Yesterday a special election was held to fill NY-3, the New York congressional district vacated by George Santos after he became only the sixth member of the House of Representatives to ever be ejected from the chamber. The district covers a suburban swathe of Long Island, one which has been trending right over the last decade or so.
If yesterday’s election is anything to go by, the Republican run of good fortune in the New York suburbs might be over. Democrat Tom Suozzi beat Republican Mazi Pilip, and it doesn’t even look like it’s going to be close. Because the suburbs are where the 2024 election will be fought and won, politicos are pouring over the tea leaves this morning to figure out the implications. Here are my takeaways:
This was a special election, and they have different turnout and engagement dynamics to presidential elections. Whichever side does best at getting their most committed activists and voters to the polls generally wins. More engaged and higher-educated voters have a higher propensity to turn out to vote in this sort of election, and nowadays those voters are more likely to vote for the Democrats.

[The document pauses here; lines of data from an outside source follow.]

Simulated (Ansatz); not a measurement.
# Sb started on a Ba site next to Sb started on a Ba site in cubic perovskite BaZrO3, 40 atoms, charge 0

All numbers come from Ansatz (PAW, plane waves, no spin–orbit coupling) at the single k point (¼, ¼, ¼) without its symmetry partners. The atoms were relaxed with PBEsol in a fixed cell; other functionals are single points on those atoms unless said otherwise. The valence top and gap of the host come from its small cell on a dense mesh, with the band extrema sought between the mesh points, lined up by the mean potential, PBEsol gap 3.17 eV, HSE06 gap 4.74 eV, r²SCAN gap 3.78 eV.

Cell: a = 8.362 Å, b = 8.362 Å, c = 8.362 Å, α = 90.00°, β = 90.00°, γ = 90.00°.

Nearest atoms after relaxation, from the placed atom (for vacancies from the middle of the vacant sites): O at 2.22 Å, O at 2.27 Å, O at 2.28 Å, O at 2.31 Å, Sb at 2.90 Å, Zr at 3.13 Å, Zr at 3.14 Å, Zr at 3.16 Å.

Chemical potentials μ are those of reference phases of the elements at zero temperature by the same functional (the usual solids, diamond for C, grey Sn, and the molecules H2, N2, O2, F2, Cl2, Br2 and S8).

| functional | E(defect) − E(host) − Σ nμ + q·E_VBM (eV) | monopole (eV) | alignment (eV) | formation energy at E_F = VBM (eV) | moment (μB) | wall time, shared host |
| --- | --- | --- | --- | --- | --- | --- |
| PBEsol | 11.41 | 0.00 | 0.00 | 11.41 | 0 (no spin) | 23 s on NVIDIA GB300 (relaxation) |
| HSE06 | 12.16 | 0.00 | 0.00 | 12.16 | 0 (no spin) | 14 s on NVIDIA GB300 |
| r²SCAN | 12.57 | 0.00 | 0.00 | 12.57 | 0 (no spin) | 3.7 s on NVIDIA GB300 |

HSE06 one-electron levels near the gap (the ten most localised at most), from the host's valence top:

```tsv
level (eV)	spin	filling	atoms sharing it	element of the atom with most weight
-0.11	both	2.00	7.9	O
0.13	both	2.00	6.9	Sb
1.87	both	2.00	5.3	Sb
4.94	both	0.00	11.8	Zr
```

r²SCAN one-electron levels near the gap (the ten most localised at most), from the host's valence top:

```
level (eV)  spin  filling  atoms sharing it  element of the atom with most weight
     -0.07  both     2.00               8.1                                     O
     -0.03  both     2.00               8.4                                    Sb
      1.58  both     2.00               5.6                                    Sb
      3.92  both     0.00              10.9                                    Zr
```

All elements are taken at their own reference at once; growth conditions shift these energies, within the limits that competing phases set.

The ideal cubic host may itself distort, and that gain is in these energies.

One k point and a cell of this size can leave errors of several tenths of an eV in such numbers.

This doesn’t necessarily translate to any advantage in the general election because the composition of the electorate will be completely different. In general elections, many more people vote. Progressives used to live and die by the idea that “if everyone votes, we win.” It’s not at all clear that this is true anymore: in fact, Democrats would probably benefit if overall turnout were lower in November, because low-propensity voters are currently more likely to be Republicans. But given the psychological and practical stakes of any election involving Donald Trump, turnout in November is likely to be high, making yesterday’s result even less predictive.
On the other hand, yesterday’s result shouldn’t be under-rated. Democrats owe much of their recent success to their strength in the suburbs, but Long Island had until now defied that trend. There were plenty of reasons for this, including the strength of the local GOP apparatus and the way in which uber-liberal New York City serves as a convenient foil for right-wing politics. A Democratic win here is a sign of strength.
Nor can the result be dismissed by saying the result was just based on local issues. The election was about local issues, but those issues are actually some of the ones likely to play a big role in November - crime and immigration. Immigration especially loomed large, given the way that the refugee crisis is overtaxing NYC’s public services. Democrat Tom Suozzi adopted an approach which, to quote Politico, “puzzled some Democrats” - he promised that if elected he would work with Republicans in order to strengthen border security. The Biden administration was already leaning hard into this message itself, and you can expect them to double down in the aftermath of this victory.
The scandal of George Santos obviously hung over the race. Santos became one of the most recognizable members of Congress in the country, and for all the wrong reasons. It was harder for the GOP to bounce back after making the major mistake of picking him as a candidate in the first place.
Suozzi’s victory has interesting implications for Congress. Republicans owe their current super-slim majority in the House in large part to their success in suburban NYC districts like NY-3. With Santos gone, Speaker Mike Johnson now can rely on a majority of (by my count) only 218 to 213, making it even harder for Congress to get anything done.
In general, this result will be interpreted as a victory for Bidenism - a moderate, suburban-oriented politics which has led the Democrats to victory after victory since 2020. Regardless of the unpopularity of the president and concerns about his age, the fact is that Democrats keep winning election after election.
But as I wrote after a big round of special elections last year, results like this also carry a warning sign for Biden. Whereas in 2020 he owed his success to being significantly more popular than down-ballot Democratic candidates, now he is significantly less popular than they are (Trump is beating Biden by about 5% in polling of NY-3). Democrats and the Democratic Party are popular. It’s the president who is not. What happens in November - and possibly the future of American democracy - turns on whether he can change that.